Jay resigned from the Court at the end of June 1795 to run for Governor of New York, an office he held from 1795 to 1801. Jay was the kingpin of the abolitionist movement in New York and in 1799 passed a sort of emancipation-through-attrition law under which Jay saw the complete abolishment of slavery in New York in his lifetime. After leaving politics in 1801 he retired to his farm in Westchester County and died there in 1829.
Jay’s place as Chief Justice was filled by the appointment of John Rutledge (1739-1800) on June 30, 1795. This was Rutledge’s second kick at the SCOTUS can: he had been one of the original associate justices in 1789, but resigned in 1791 (before ever hearing a case) to accept an appointment as chief justice of the supreme court of South Carolina. Rutledge was named Chief Justice by recess appointment, meaning the Senate was out of session at the time. Over that summer Rutledge had given a speech denouncing Jay’s Treaty, losing him the support of the Federalist Party and the Washington administration. When it returned the Senate rejected Rutledge’s appointment, the only time a recess appointment has ever been overturned in Supreme Court history. Rutledge resigned on December 28, 1795, after only two days short of exactly six months as Chief Justice.
Rutledge was from a large and rich family in Charleston, South Carolina; his younger brother Edward signed the Declaration of Independence. Rutledge learned law by apprenticing in London, at the ancient Middle Temple. After returning to America Rutledge was a central opponent of the Stamp Act of 1765 and a delegate to the Continental Congress. In 1776 South Carolina passed a new constitution and Rutledge was elected its first President, from 1776 to 1778. After the constitution was altered he served as Governor from 1779 to 1782, and was a South Carolina delegate to the Constitutional Convention of 1787, where he strongly opposed limiting voting rights to landowners, but also defended slavery.

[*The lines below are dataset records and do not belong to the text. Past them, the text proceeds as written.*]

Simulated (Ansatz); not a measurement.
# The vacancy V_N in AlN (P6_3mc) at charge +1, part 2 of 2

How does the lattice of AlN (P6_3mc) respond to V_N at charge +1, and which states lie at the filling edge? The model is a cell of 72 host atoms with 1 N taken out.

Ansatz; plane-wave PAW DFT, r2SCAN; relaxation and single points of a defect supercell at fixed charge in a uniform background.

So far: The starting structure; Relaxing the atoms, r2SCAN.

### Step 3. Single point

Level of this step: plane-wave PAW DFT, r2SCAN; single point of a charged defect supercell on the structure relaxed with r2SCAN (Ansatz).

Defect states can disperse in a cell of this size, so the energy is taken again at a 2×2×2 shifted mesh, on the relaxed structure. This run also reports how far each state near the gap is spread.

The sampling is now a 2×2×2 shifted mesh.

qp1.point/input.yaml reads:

The Rutledge court heard only two cases, but they were both fairly important: United States v. Peters established that American courts held no jurisdiction concerning crimes involving Americans in international waters; and Talbot v. Janson decided that American citizens renouncing citizenship of a state or taking citizenship of another country didn’t automatically lose US citizenship, thus making dual citizenship possible.
Rutledge’s rejection by the Senate left him mentally unstable and tried to commit suicide by drowning shortly thereafter. He withdrew from public life and died at his home in Charleston in 1800.
Rutledge was succeeded by Oliver Ellsworth (1745-1807), Chief Justice from March 1796 to September 1800. He was born north of Hartford, Connecticut, and went to Yale for two years before transferring to Princeton and graduating with a degree in theology. He started studying law soon after and passed the bar exams in 1771, settling in Hartford and practicing law while raising nine kids, including Connecticut governor William Ellsworth and Commissioner of the US Patent Office Henry Ellsworth. Ellsworth was a Connecticut delegate to both the Continental Congress and the Constitutional Convention, where his main contribution was making the United States Government refer to itself as “the United States Government”, as opposed to Edmund Randolph’s suggestion to use “the National Government of the United States”. He served as a US senator for Connecticut from 1789 to 1796 and sponsored the Judiciary Act of 1789 that established the federal court system.
The Ellsworth court was the last period before the Supreme Court as we know it today was formed. Two of the cases it did hear were two important firsts: Hylton v. United States of 1796 was the first time the Court ruled on whether or not a law was “constitutional”, and 1799’s New York v. Connecticut was the first time two states sued each other. (Connecticut won.) There were another two important cases: Hollingsworth v. Virginia of 1798 ruled the President had no role in constitutional amendments; and 1798’s Calder v. Bull determined the constitutional prohibition on ex post facto laws (laws that retroactively change other laws) only applied to criminal law and not civil law.
From 1799 to 1800 Ellsworth led a mission to France to negotiate with Napoleon over shipping restrictions. He fell ill on the voyage home and retired from public life on his arrival, dying at home in 1807.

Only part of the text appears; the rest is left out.